There’s a widespread perception that Americans are inadequately prepared for retirement – they don’t save enough when they’re working, and in retirement their puny pension income forces them to rely on Social Security. In response, elected officials like Sen. Elizabeth Warren propose increasing social security benefits, despite the program facing multi-trillion dollar underfunding. But in today’s Wall Street Journal, Syl Schieber and I write that this perceived retirement crisis is at least partly based on bad data.
The most common reference for retirement income, the Social Security Administration’s Income of the Aged series, relies on Current Population Survey data that doesn’t count most IRA or 401(k) withdrawals as income. In the CPS, only regular payments from a pension count as income – think of a traditional defined benefit pension or a monthly annuity payment. Irregular or as-needed payments, such as drawing down your 401(k) or IRA when you need funds, aren’t counted as income.
For instance, in 2008:
- The CPS reported $5.6 billion in individual IRA income, but retirees themselves reported $111 billion in IRA income to the IRS.

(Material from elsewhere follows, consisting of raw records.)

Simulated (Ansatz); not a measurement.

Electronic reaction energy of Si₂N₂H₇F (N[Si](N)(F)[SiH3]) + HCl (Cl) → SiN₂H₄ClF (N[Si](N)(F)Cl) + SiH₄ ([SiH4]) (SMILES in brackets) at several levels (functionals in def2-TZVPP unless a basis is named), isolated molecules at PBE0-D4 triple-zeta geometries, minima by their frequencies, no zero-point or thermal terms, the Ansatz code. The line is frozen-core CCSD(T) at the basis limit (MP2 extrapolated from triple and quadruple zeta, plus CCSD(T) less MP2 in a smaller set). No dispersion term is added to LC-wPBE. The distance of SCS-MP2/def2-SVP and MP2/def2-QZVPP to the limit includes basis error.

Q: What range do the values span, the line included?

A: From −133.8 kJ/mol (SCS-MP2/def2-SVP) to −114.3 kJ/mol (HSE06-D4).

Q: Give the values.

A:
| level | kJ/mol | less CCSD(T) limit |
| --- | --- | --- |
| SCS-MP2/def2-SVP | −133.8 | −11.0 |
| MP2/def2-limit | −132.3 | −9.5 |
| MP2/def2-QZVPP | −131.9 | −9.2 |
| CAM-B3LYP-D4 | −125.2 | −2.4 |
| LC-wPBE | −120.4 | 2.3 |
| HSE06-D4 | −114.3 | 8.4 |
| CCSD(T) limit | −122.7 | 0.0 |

- The CPS reports that households receiving Social Security benefits collected $222 billion in pensions or annuity income. But federal tax filings show that these same households received $457 billion of pension or annuity income.
In total, the CPS is effectively defining away upwards of 60% of IRA and 401(k) income. It’s not hard to see how this could create the perception of a retirement crisis. Moreover, as Americans increasingly rely on IRAs and 401(k)s these data errors will only grow more important.
There are a range of other issues in understanding how well prepared Americans are for retirement. But this one is pretty important.